A developer is staring at two dashboards. One shows clusters from Amazon ECS, the other from Google Kubernetes Engine. The same app, duplicated effort. Two policies, two CI/CD templates, and one tired sigh. It works, but no one calls it joyful.
Both ECS and GKE solve the same problem: running containers reliably at scale. ECS excels inside AWS, tied neatly to IAM and CloudWatch. GKE runs anywhere Google Cloud can reach, backed by declarative Kubernetes goodness. Teams that operate across clouds often need both, and that is where “ECS Google GKE” stops being a search term and becomes a real headache to untangle.
The integration starts with identity. Instead of juggling keys, each cluster should trust a single provider like Okta or an OIDC-compliant IdP. Map those roles to Kubernetes service accounts or ECS task roles. The magic is not in the YAML, it is in the shared authority that keeps humans and workloads consistent. Once credentials flow through federated identity, you can automate deployment pipelines that span ECS and GKE without leaking static secrets.
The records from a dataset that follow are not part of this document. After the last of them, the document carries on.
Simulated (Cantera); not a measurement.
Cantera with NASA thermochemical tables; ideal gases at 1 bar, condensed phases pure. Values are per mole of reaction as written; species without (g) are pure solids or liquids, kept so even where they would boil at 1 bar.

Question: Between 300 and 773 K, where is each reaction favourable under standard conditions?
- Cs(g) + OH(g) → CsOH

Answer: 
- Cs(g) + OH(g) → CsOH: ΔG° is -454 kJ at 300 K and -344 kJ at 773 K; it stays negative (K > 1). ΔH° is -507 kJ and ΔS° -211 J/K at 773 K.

Network policy alignment comes next. Use common service meshes or consistent ingress patterns so traffic policies match across clouds. Developers can route services through a unified domain model rather than guessing where “prod-api-west” actually lives. Secrets managers such as AWS Secrets Manager or Google Secret Manager can integrate with both, as long as you pin lifecycle rotation to your CI events.